Two dozen letters have been sent to the Florida Department of Corrections Literature Review Committee urging it to reverse the ban prison authorities have placed on Militant issue no. 17 at Jackson Correctional Institution in Malone, Florida. More are on the way.
The Militant filed an appeal with the Department of Corrections challenging the ban, which violates the right of the Militant to reach its subscribers behind bars and their right to read what they choose.
The Militant was informed May 17 by Jackson Correctional Institution authorities that they had impounded that issue, dated April 29, for running a photo that “shows dead person being paraded around on a motorcycle.” The authorities claim that the photo and the Militant itself “depict hatred toward a specific race.”
In fact, this widely circulated Associated Press picture accompanied an article in the paper opposing Jew-hatred. It shows the body of a Jewish man murdered by Hamas during its deadly Oct. 7 pogrom in Israel being driven around Gaza City to cheers by the Islamist group’s supporters.
“Far from depicting hatred toward any race, the Militant calls for uniting Jewish, Arab, immigrant and other workers to defend their common class interests,” said Militant editor John Studer.
Prison authorities claim the photo is “dangerously inflammatory” and violates prison rules, including the encouragement of “riot, insurrection, rebellion” and “organized prison protest.”
“Nothing in the photo, even standing alone, could possibly be construed as advocating or encouraging riot, insurrection, etc.,” writes Militant attorney David Goldstein in appealing the paper’s impoundment.

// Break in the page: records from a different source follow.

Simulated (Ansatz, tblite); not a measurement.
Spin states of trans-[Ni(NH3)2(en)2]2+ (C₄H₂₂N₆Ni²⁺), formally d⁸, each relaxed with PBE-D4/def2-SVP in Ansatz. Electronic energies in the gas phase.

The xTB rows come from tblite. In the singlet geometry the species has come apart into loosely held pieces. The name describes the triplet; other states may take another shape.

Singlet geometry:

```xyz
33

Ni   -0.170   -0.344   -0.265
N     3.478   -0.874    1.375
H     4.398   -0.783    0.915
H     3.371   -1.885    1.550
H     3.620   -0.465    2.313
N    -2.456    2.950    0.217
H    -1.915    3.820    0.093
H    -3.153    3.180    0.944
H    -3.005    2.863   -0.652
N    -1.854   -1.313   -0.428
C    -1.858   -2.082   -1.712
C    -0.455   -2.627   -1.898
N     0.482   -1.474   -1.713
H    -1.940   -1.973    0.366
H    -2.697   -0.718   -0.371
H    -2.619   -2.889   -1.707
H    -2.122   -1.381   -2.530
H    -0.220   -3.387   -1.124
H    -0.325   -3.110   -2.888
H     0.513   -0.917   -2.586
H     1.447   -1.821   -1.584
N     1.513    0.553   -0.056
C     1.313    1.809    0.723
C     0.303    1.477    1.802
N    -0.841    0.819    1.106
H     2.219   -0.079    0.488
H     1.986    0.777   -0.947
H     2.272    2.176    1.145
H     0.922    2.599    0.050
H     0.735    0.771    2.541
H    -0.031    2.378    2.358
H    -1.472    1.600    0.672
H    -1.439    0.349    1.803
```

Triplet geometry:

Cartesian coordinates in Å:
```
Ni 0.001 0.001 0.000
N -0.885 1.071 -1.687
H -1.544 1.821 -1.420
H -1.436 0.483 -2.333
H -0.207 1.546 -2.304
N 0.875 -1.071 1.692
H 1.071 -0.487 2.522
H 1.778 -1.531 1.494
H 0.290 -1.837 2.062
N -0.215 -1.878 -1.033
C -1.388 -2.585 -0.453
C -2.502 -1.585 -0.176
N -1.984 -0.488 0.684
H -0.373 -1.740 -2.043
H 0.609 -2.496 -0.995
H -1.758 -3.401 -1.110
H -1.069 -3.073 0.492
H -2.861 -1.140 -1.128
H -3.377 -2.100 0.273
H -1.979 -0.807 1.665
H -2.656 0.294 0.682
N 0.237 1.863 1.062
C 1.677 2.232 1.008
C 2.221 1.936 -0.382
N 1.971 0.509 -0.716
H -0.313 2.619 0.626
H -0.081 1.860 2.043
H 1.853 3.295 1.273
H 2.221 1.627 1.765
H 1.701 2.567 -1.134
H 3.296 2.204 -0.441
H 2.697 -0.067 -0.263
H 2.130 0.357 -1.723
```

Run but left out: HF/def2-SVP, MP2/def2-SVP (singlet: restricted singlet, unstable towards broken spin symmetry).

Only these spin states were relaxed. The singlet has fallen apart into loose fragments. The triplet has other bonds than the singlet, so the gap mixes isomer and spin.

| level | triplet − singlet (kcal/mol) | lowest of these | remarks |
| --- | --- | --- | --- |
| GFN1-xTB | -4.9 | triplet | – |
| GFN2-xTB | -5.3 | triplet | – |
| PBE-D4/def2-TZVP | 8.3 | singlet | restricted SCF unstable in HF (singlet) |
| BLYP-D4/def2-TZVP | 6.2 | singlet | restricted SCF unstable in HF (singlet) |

“The question here,” Goldstein writes, should not be about the “objectively false accusation that the ‘Magazine depict[s] hatred toward a specific race,’ but why Jackson was so determined in the first place to prevent its inmates from reading articles that condemn Hamas’ atrocities, the Iranian government, and anti-Semitism.”
“The U.S. Constitution is violated by your ruling,” David Menefee, secretary-treasurer/business agent for Bakery, Confectionery, Tobacco Workers and Grain Millers Local 111 in Fort Worth, Texas, wrote to prison authorities July 1. “The freedoms contained in it are necessary and must be defended at all costs, including freedom of speech and freedom of the press. To that end, you must reverse your action and allow subscribing inmates to receive the Militant without interference.”
Petitions from workers at BCTGM-organized plants calling for overturning the ban have been sent to the Literature Review Committee from over a dozen workers in Grand Prairie, Texas, and a BCTGM-organized plant in Chicago, among others.
“We demand you reverse the banning of the Militant and let prisoners read literature of their choice,” said the letter signed by five BCTGM Local 1 members in Chicago.
Letters demanding the ban be lifted have come from the American Civil Liberties Union Florida; Florida Press Association; Reporters Committee for Freedom of the Press; PEN America; Amnesty International; Inna Stravitsky, former president of the Holocaust Memorial Committee of Brooklyn; and Mark Lee, financial secretary/treasurer of BCTGM Local 57 in Mount Gilead, Ohio.
The ban is “an unconstitutional violation of the First Amendment rights to free speech,” wrote Carl Weinberg, Executive Committee member of American Association of University Professors/American Federation of Teachers union in Bloomington, Indiana. “Prisoners everywhere (and all Americans) have the right to receive information of their choosing. Please reverse the impoundment of issue no. 17.”
Letters can be emailed to Saritza.Legault@fdc.myflorida.com or sent to the Florida Department of Corrections, Literature Review Committee, 501 South Calhoun St., Tallahassee, FL 32399-2500, with copies to themilitant@mac.com.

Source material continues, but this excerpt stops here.